Conciliation service Acas will chair a meeting between BA and the unions on Wednesday to try to reach an agreement.

The company had set a deadline of June 30 to reach a deal on 4,500 job cuts, and other major changes, but there is no agreement.

BA want to introduce a new, ‘starter rate’ of £11,000, just over £200 a week and introduce a two-tier workforce.

Last month, BA wrote to all 40,000 workers and asked them to volunteer to work for one month for nothing.

Despite the fact that the Unite union did not issue an instruction that union members must not work for nothing, only 800 workers volunteered to work as a slave for up to a month.

A Unite spokesman admitted yesterday: ‘Our members have shown that feelings are running very high. They have sent a very clear message that they don’t want us to make any further concessions that would lead to an assault on their terms and conditions.’

BA workers must get ready for strike action, and get ready for a struggle to win the renationalisation of BA, which is the only way to keep the airline afloat, and to keep the wages and conditions that workers have built up over the years.

The alternative to this can be seen with Ryanair, one of the leading exponents of the race to the bottom, junking jobs, wages, conditions and airline passenger comfort.

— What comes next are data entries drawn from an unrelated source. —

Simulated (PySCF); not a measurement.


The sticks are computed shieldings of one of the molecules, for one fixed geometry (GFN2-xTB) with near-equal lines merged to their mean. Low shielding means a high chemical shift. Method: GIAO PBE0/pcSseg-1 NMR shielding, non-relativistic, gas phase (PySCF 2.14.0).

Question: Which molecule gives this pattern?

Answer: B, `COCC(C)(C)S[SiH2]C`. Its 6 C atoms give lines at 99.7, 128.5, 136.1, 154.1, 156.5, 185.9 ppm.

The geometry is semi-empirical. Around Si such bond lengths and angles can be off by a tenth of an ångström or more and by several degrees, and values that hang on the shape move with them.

Ryanair boss Michael O’Leary has told Sky News that he was considering ripping out the back few rows of seats on some Ryanair flights so that passengers would be able to sit on bar stools, or stand up for flights lasting less than an hour and a half, that would take them to most European capitals.

O’Leary added that he had asked Boeing to look at the possibility of converting its planes or delivering a new fleet with ‘vertical seating’. This would be no different to ‘what happens on trains where you see thousands of people who cannot get a seat standing in the aisles, and it happens regularly on the Underground.’

O’Leary said he got the idea from a Chinese airline which said it could squeeze 50% more passengers on board and cut costs by 20%.

This is ‘progress’ under capitalism.

Airlines where planes take off and land with passengers standing, presumably strapped to rails, where they pay to go to the toilet, and where cabin crew have the impossible task of trying to see that passengers are safe – all to make a profit!

This is not the future: it is a catastrophe that is already being planned, by those that are setting the pace for air travel in the conditions of the capitalist slump.

It is crystal clear that safe and comfortable air travel, for passengers and cabin crew, is not what crisis-ridden capitalism has on offer.

The only way forward for air travel is through the development of a nationalised and integrated transport system bringing together air, road and rail transport as an integrated and planned whole, that can guarantee safe and comfortable travel, as well as well paid and satisfying careers for aircrew and all transport workers.

Modern transport does not go hand in hand with slump-ridden, profit-crazy, stop-at-nothing capitalism.

BA workers are right to defend their jobs, wages and conditions of service. They are right to prepare for strike action.

They must unite with all the transport unions to defend their basic rights and fight for the nationalisation and integration of the transport industries.